Tracey Broome said...

The last class I taught at the artcenter, I had a student, by class three she was asking me about craft shows and where she could sell her work! I didn't start selling my work until I had "practiced" for seven years! Even then it wasn't the best stuff. That is a big irritation for me! I say bring on the tourists, educate everyone you can about handmade crafts! Wow, I went back and read all the comments on your last post, really interesting post!

Lori Buff said...

My students who develop the fastest are the rare one's that want to practice centering until they get it right even if that takes days, then they move to the next step and practice that until they get it down well,...
Good news about the camera.

Patricia Griffin Ceramics said...

A month is just about enough time to get the pottery "bug" (or passion, depending upon who you talk to!)... and then you spend the next 10, 15, 20, etc. years trying to get it right. Oh man, I can't imagine just doing it for a month.

Hollis Engley said...

There's nothing like getting on the wheel with clay for the first time to bring you down to earth. No doubt that's happened to them by now.

Unknown said...

When I took my pottery class this summer, I made myself throw 6 in. cylinders for the first two classes, just to get those skills back. No one in the class could understand why I did it, but those fundamentals get you every time.

Michèle Hastings said...

when i was taking classes at the NH Institute of Art there was a woman in the Fall semester who had been to a craft show during the summer and saw some ceramic lanterns that she loved. She QUIT her job and took the class so that she could make them and start doing shows. She had never touched clay before and after the Christmas break we never saw her again.

John Bauman said...

Heh...

There's an old joke about the kid who gets a guitar for his birthday. He immediately signs up for lessons. First week's lesson he learns the C chord. Second week he learns the G chord. Third week the teacher shows him the D chord.

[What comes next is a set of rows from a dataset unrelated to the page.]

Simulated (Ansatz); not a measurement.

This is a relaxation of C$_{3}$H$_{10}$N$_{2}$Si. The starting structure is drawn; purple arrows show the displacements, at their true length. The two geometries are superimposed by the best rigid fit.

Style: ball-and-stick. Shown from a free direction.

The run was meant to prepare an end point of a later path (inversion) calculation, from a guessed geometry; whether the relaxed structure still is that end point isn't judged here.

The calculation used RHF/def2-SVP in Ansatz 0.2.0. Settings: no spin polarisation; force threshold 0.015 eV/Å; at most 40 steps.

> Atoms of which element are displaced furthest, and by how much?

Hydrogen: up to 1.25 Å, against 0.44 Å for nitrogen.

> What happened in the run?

Fourth week the kid is a no show. Teacher's a bit concerned. Where's the kid? So he calls him up.

Kid answers the phone and says, "Oh, sorry, I should have called. I had a gig."

I had one and a half college classes taught by a grad student (not a prof). Half way through the second semester I went to work, throwing small pieces for a local potter. I worked for him for about three of four months (the two of us throwing all day while listening to reel-to-reel tapes of old Smother's Brothers recordings.

That potter moved out of town, so within two years of my throwing my first piece, I was building my shop and selling my own pottery.

I don't recommend it as a sound footing, but I lived in a trailer and paid $25 for rent. Those trailer years I made 3000-3500 pieces a year out of an 8'X16' shed and survived.

Sometimes dreams exceed reason and we get away with it anyway.

cookingwithgas said...

Hello All- love your impute-but John you just make me laugh out loud- thanks for the chuckles and the realistic views from all of you!